S3A: fails while S3: works in Spark EMR

2020-07-16 03:03发布

问题:

I'm using EMR 5.5.0 with Spark. If I write a simple file to s3 using an s3://... URL it writes fine. But if I use an s3a://... address, it fails with Service: Amazon S3; Status Code: 403; Error Code: AccessDenied

Using the AWS command line I'm able to cp, mv, and rm any file in the path I'm writing to. But from spark, s3a fails on the put command.

We have Server Side Encryption Enabled, and I know spark knows because the s3 URLs work. Any ideas?
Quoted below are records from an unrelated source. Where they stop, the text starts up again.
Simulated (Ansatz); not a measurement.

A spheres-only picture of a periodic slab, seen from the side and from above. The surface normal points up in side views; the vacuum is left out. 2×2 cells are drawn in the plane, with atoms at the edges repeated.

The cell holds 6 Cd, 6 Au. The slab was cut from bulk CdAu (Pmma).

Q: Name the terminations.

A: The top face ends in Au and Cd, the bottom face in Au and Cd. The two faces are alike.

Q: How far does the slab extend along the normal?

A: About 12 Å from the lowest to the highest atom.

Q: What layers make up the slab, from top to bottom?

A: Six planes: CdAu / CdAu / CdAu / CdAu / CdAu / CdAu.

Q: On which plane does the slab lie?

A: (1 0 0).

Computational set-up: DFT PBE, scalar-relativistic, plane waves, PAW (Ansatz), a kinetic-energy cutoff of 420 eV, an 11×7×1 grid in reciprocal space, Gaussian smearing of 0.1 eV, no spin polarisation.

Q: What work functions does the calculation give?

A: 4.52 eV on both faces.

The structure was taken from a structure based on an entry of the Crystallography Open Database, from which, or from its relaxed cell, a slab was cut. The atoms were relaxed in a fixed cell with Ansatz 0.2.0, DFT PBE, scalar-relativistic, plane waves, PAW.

Failed PUT DEBUG logs here. Maybe its important to note, I'm doing an rdd.saveAsTextFile(path) but the put command says its trying to write to /my-bucket/tmp/carlos/testWrite/4/_temporary/0/ which it should only do in parquet? Not sure if that detail is relevant but thought I would mention.

回答1:

s3a is the actively maintained S3 client in Apache Hadoop. AWS forked their own client off from the Apache s3n:// client many years ago & (presumably) have massively reworked theirs.

They can read and write the same data, but some bits of EMR expect extra methods in the filesystem client which only EMR s3 supports...you cannot safely use s3a.

There's also the original ASF s3:// client which is incompatible with everything else, but was the first code used to connect Hadoop with S3, way before EMR was a product from amazon.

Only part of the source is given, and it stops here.